- in Environment
A post-Brexit trade deal between the UK and Japan may have met an unlikely obstacle – stilton cheese.
On Friday, the two sides said they hoped to agree the details of a post-Brexit trade agreement by the end of the month.
The Department for International Trade said talks are ongoing.
But progress has reportedly been blown off course after International Trade Secretary Liz Truss requested better terms for British blue cheeses.
The Financial Times, which first reported that talks had hit a snag, said Ms Truss may be looking for a symbolic victory, as sales of blue cheese to Japan from the UK were only £102,000 last year.
A better deal for the products may mean her department could claim a slightly more favourable deal than the one the EU secured with Japan last year, when the two sides secured a cut of €1bn of tariffs on food.
Dairy and other food products are among the EU’s biggest exports to Japan.
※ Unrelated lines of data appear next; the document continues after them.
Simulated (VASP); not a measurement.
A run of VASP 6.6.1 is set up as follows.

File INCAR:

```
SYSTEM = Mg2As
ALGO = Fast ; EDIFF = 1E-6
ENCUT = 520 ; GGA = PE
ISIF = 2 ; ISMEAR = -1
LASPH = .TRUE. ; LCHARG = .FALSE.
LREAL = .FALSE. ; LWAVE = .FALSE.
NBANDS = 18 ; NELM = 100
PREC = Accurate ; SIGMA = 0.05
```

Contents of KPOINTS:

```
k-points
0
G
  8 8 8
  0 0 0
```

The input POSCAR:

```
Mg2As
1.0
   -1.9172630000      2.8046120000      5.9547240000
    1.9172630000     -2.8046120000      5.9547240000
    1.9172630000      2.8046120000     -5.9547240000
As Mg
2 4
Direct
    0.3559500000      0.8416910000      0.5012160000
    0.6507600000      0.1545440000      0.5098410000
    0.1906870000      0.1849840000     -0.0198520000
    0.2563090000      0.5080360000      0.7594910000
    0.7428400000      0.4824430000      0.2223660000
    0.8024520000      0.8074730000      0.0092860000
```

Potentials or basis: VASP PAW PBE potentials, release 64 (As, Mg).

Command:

Ms Truss is a long-term fan of UK produce. In 2014, when she was environment secretary she told the Conservative Party conference it was a “disgrace” that “we import two-thirds of our apples, nine-tenths of our pears, and two-thirds of our cheese”.
The Department for International Trade declined to say more about the report, other than that talks are ongoing and point to Ms Truss’s comments from Friday, when she said a consensus had been reached between the UK and Japan and said a deal was expected by the end of the month.
“Negotiations have been positive and productive, and we have reached consensus on the major elements of a deal – including ambitious provisions in areas like digital, data and financial services that go significantly beyond the EU-Japan deal,” she said in a statement at the time.
“Our shared aim is to reach a formal agreement in principle by the end of August.”